Emerging growth company ¨
If an emerging growth company, indicate by check mark if the
registrant has elected not to use the extended transition period for complying with any new or revised financial accounting standards
provided pursuant to Section 13(a) of the Exchange Act. ¨
Item 7.01 Regulation FD Disclosure.
On April 8, 2020, Booking Holdings Inc.
(the “Company”) issued a press release announcing the pricing of an offering of $1,000,000,000 aggregate principal
amount of its 4.100% senior notes due 2025, $750,000,000 aggregate principal amount of its 4.500% senior notes due 2027 and $1,500,000,000
aggregate principal amount of its 4.625% senior notes due 2030 pursuant to an effective registration statement filed with the U.S.
Securities and Exchange Commission. A copy of the press release is attached hereto as Exhibit 99.1 and is incorporated herein by
reference.
On April 8, 2020, the Company issued a press
release announcing the pricing of an offering of $750,000,000 aggregate principal amount of its 0.75% convertible senior notes
due 2025 in a private offering to qualified institutional buyers pursuant to Rule 144A under the Securities Act of 1933, as amended.
A copy of the press release is attached hereto as Exhibit 99.2 and is incorporated herein by reference.

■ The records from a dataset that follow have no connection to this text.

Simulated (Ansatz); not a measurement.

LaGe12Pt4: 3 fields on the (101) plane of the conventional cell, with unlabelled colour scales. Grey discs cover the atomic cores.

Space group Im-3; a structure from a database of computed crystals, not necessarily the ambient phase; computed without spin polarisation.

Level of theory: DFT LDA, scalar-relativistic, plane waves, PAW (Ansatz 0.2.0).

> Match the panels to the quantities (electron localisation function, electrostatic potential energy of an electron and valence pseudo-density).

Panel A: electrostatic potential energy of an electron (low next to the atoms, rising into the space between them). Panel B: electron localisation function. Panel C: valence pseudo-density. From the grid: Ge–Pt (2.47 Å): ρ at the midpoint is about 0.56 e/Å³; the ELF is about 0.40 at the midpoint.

The information furnished herewith pursuant
to this Item 7.01 of this Current Report shall not be deemed to be “filed” for purposes of Section 18 of the Securities
Exchange Act of 1934, as amended (the “Exchange Act”), or otherwise subject to the liabilities of that section, and
shall not be incorporated by reference into any registration statement or other document under the Securities Act of 1933, as amended,
or the Exchange Act, except as shall be expressly set forth by specific reference in such filing.
This Current Report on Form 8-K and the
attached exhibits contain forward-looking statements. These forward-looking statements reflect our views regarding current expectations
and projections about future events and conditions and are based on currently available information. These forward-looking statements
are not guarantees of future performance and are subject to risks, uncertainties and assumptions that are difficult to predict,
including the Risk Factors identified in our most recently filed annual report on Form 10-K; therefore, our actual results could
differ materially from those expressed, implied or forecast in any such forward-looking statements. Expressions of future goals
and expectations and similar expressions, including “may,” “will,” “should,” “could,”
“aims,” “seeks,” “expects,” “plans,” “anticipates,” “intends,”
“believes,” “estimates,” “predicts,” “potential,” “targets,” and “continue,”
reflecting something other than historical fact are intended to identify forward-looking statements. Unless required by law, we
undertake no obligation to update publicly any forward-looking statements, whether as a result of new information, future events
or otherwise. However, readers should carefully review the reports and documents we file or furnish from time to time with the
Securities and Exchange Commission, particularly our annual reports on Form 10-K, quarterly reports on Form 10-Q and current reports
on Form 8-K.
Item 9.01 Financial Statements and Exhibits.
(d) Exhibits
SIGNATURES
Pursuant to the requirements of the Securities
Exchange Act of 1934, the Registrant has duly caused this report to be signed on its behalf by the undersigned hereunto duly authorized.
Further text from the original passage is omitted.